These guest appearances by the glitterati of British Theatre are perhaps distracting, and diminish a little from the central story of the Smith family going to war, but otherwise Attenborough has a firm grip on contrasting the high luxury and pomposity of the officers, with the degradation and camaraderie of the men in the trenches.

For whatever reason, the entire film was shot, and set, around Brighton, with the old West Pier (nowadays sadly crumbling into the sea since Christmas 2000) as the main focus of the action. Rather akin to Olivier's Henry V(qv), the setting gradually switches to a more grimly realistic setting as the conflict deepens, whilst the officers remain aloof back on Brighton Pier. This juxtaposition is a little odd for me, after a while, when it would be better leaving the pier and focusing totally on the "real" setting.
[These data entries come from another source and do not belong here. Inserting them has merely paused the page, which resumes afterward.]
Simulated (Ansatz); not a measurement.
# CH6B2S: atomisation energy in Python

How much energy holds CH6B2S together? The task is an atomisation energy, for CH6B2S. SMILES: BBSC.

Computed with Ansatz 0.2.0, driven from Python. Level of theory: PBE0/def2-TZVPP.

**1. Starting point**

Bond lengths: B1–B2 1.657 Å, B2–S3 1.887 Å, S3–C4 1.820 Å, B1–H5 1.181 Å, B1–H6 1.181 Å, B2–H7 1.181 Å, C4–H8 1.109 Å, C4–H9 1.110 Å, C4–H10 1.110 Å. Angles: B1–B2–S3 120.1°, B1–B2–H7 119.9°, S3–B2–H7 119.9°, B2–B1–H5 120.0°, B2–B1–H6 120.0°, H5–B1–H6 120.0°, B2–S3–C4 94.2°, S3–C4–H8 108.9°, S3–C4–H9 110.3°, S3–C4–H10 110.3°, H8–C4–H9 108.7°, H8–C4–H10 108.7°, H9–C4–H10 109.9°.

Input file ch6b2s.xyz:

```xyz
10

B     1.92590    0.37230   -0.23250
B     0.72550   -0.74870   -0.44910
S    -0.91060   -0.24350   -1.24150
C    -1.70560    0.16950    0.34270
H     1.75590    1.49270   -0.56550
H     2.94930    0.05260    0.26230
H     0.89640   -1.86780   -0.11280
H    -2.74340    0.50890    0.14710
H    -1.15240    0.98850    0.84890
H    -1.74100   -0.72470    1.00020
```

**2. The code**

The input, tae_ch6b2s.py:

The satire works at its best during numbers like "They Were Only Playing Leapfrog", sung by several caustic ANZAC soldiers whilst Haig and company hop and skip over each other, as well as the early recruitment songs inside the theatre on Brighton's East Pier with Maggie Smith (and a young Jane Seymour in the chorus) enticing young men onto the stage to go into the Front Line, and especially the incredible closing shot of the film with a whole meadow full (literally) of crosses.

The songs in this musical, it should be noted, are all completely from the period in which it is set, including the title number. This gives it an extra sense of authenticity but also poignancy; we often think nowadays how futile the First World War was, and how different attitudes toward it were in those days, but these very same anti-war sentiments were felt at the time, as the songs testify.

This nostalgia was borne out when I visited my grandmother in London on the weekend of Remembrance Sunday in 1988. At her Dalston flat the TV was showing OWALW which I watched with curiosity, and though I didn't expect Nan to enjoy this sort of satirical film, she was nonetheless moved and engaged by the atmosphere of the time conjured by the songs.

More recently, at the Cambridge Arts Cinema (who nervously but perhaps quite appositely showed the film a month after September 11th) where I first saw OWALW in its proper big screen setting, the projectionist didn't realise that there were no end credits, and the film ran right out to reveal a blank white screen.

I defy anyone not to be moved, or "blown away" as they say, by the closing scene of the film. It is a vivid lasting memory of the First World War, which gets the point across with total clarity.